Recently, the Central Connecticut Woodturners (CCW) collaborated with NFA for the second year in a row. People of all ages were able to attend a woodturning event held in Slater. Every person who attended created, or “turned,” their own pen out of the the beech tree wood.
Jared Ramsdell is a member of the CCWT.
“The [Slater] museum wanted to bring people in and expose them to a new art form they may not have known about, [to]give it a try, and see if they liked it,” said Ramsdell.
“I think it’s a really cool thing, because then you get to make your own pen from the wood, and you have to make your own memento from the tree. It’s really neat that they’re repurposing the wood,” commented Wheeler.
NFA alumna, Janis Sawicki, believes that the Beech Tree meant a great deal to her and her classmates.
“The Beech Tree was always there, it was a presence on campus, it was something that we all knew it was there. It was alive, it was beautiful… it was part of what NFA was.”
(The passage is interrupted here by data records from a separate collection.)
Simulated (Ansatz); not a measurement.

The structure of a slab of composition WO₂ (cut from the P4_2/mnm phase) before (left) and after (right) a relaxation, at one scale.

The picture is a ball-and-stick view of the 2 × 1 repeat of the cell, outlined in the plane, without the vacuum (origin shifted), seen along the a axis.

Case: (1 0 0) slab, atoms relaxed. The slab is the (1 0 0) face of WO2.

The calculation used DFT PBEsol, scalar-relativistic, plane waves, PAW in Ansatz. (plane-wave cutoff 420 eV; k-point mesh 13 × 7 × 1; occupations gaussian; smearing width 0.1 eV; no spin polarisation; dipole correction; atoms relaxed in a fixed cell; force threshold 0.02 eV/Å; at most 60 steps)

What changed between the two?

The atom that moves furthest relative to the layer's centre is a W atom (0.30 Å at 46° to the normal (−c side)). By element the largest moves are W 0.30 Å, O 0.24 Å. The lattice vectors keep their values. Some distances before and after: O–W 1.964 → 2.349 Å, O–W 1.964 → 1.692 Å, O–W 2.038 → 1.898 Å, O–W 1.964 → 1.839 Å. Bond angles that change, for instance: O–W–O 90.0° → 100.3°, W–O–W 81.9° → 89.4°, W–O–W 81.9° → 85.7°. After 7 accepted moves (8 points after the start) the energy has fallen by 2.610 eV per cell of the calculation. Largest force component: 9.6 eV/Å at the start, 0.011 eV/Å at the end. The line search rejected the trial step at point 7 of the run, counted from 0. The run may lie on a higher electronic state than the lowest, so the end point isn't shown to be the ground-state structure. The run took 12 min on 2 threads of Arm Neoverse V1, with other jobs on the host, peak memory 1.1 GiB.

NFA saved the wood from the tree, with the intention to use it in future projects. In addition to the beech tree pens, the school recently created the Beech Tree Lounge in the Latham building. The lounge features a life size painting of the tree, and benches made out of the tree’s wood.
“It’s the first thing you see when you walk through those double doors, and it’s a great way to remember the tree,” added Wheeler.